Both Havelock North / Hastings and Christchurch water supplies are drawn from underground aquifers when most other towns and cities in New Zealand have large reservoirs.  Sunlight will dissipate chlorine in treated water in a large reservoir reducing high concentrations of chlorine.

 

In late March 2018 the Christchurch City Council commenced chlorination of the city drinking water supply and significant numbers of copper HWC’s started to fail from July 2018 onwards.  The most common cause of failure is pinhole corrosion in the bottom dome of the HWC.  This corrosion is otherwise referred to as pitting and presents itself as a jade green lump on the inside of the bottom dome of the HWC and a neatly drilled hole looking from the outside of the HWC.

 

Superheat, Rheem and Rinnai are working together with the Christchurch City Council to identify the cause of the failure of copper HWC’s and the failure of elements in stainless steel hot water cylinders.  It is likely that the change in the water chemistry is responsible for the pitting and failure of the hot HWC’s and may in future result in pinhole corrosion in copper pipework.  This prognosis will be investigated and reported.

Trevor, Managing Director

Investigation into the cause of failure of copper hot water cylinders in Christchurch 2018

 

Superheat commissioned an investigation by the University of Canterbury into the failure of copper hot water cylinders (HWC’s) in Christchurch following the chlorination of the Christchurch water supply. The investigation was led by Professor Milo Kral, a respected authority in corrosion study.

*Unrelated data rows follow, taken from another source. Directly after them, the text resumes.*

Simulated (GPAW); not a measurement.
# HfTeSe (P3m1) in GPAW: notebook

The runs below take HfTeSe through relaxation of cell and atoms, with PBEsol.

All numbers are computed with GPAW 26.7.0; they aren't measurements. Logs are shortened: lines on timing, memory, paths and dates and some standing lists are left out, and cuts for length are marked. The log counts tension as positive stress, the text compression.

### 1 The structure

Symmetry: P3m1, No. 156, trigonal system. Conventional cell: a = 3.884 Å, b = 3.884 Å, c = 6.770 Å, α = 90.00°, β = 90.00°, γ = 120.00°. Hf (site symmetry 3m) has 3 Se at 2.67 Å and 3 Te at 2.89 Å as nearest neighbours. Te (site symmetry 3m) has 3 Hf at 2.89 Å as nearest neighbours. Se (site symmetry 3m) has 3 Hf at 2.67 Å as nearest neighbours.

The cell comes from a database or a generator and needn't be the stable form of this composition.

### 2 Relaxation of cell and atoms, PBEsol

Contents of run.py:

Forty failed copper HWC’s were inspected using an Endoscope camera. The camera showed signs of pitting in the bottom dome of all the inspected HWC’s. Four HWC’s were selected for further testing by Professor Kral’s team. The selected four HWC’s represented a range of ages, manufacturer’s and geographic locations in the City.

The report “Copper Hot Water Cylinder Corrosion Analysis” identified the following points.

  • The research found that all the tested HWC’s failed due to leaks caused by pitting corrosion. Pitting corrosion is a localised form of corrosion characterised by cavities or holes in the affected material.
  • The HWC’s tested all had multiple corrosion pits and there was no difference in the pitting behaviour between any of the HWC’s tested.
  • The pitting occurred most often in regions of the HWC bottom dome with the largest sediment deposits.
  • EDS (Energy Dispersive X-Ray Spectroscopy) analysis detected chlorine in the corrosion products of all pitting sites.
  • Chlorine was detected only at the pit locations and not on other surfaces.
  • EDS analysis showed the presence of iron oxide in corrosion products on all tested HWC’s.

The report concluded that the pitting observed was most likely due to the presence of chlorine and was influenced by the presence of iron in the sediments that settled to the bottom of the cylinders.

My view is that in the absence of a credible alternative proposition, the chlorination of the Christchurch water supply by the Christchurch City Council has caused the failure of copper hot water cylinders.